TEL AVIV, Israel (AP) — Israel's defense minister said Wednesday that Lebanon would "pay the full price" for Iran's entrenchment in any future war, the latest in a series of Israeli warnings about Tehran's growing presence in neighboring Lebanon and Syria.
Avigdor Lieberman said Hezbollah guerrillas have sacrificed Lebanon's national interests by subjugating the country to Iran. As a result, he said, all of Lebanon would be fair game in a future war.
Speaking to the Institute for National Security Studies' annual conference, Lieberman said the Lebanese army will be targeted and "if citizens of Tel Aviv are forced to sit in shelters, all of Beirut will too."
He also described as "very provocative" Lebanon's offshore oil and gas exploration tender on the countries' maritime border and suggested that Lebanon had put out a tender to international groups for a gas field "which is by all accounts ours."
His comments drew sharp condemnation from Hezbollah and Lebanese officials, including Prime Minister Saad Hariri, a Western ally, who described Lieberman's comments as a "blatant provocation that Lebanon rejects."
He said Lieberman's claim is "invalid in form and substance" and that the Lebanese government would follow this up "with the competent international parties to assert its legitimate right to act in its territorial waters."
Lebanon last year approved the licenses for an international consortium led by France's Total, Italy's ENI and Russia's Novatek to move forward with offshore oil and gas development for two of five blocks in the Mediterranean Sea, including one known as Block 9 that is disputed in part with Israel.

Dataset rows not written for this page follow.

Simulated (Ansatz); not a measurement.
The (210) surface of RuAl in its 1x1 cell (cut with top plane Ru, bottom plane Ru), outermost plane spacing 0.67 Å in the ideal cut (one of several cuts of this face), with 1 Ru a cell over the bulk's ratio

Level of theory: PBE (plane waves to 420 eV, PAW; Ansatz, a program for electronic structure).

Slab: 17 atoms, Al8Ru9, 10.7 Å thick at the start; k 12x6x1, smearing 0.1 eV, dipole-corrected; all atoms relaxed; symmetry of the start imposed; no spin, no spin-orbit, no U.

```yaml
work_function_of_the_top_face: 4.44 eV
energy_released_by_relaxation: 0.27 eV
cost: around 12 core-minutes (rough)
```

Lebanese officials say the country will start exploratory offshore drilling in 2019 and say Lebanon wants to assert its resource rights along the length of its maritime territories.
A major find in Lebanon's southernmost waters could raise the possibility of a dispute with Israel, which is developing a number of offshore gas deposits, with one large field, Tamar, already producing gas, and the larger Leviathan field set to go online next year.
There are over 800 square kilometers (300 square miles) of waters claimed by the two countries, which are technically in a state of conflict. Israel and Hezbollah fought a month-long war in 2006.
Hezbollah, in a statement, said Lieberman's remarks offer new proof of Israel's ambitions to steal Lebanon's resources and said it would confront any aggression against Lebanon's rights.
Israel's chief military spokesman this week said it was "prepared for all the scenarios." The Iranian-backed Hezbollah wields enormous political and military influence in Lebanon.
Its leader, Hassan Nasrallah, has said the Shiite militant group does not seek to provoke a war with Israel but would respond with crushing force should Israel attack Lebanon.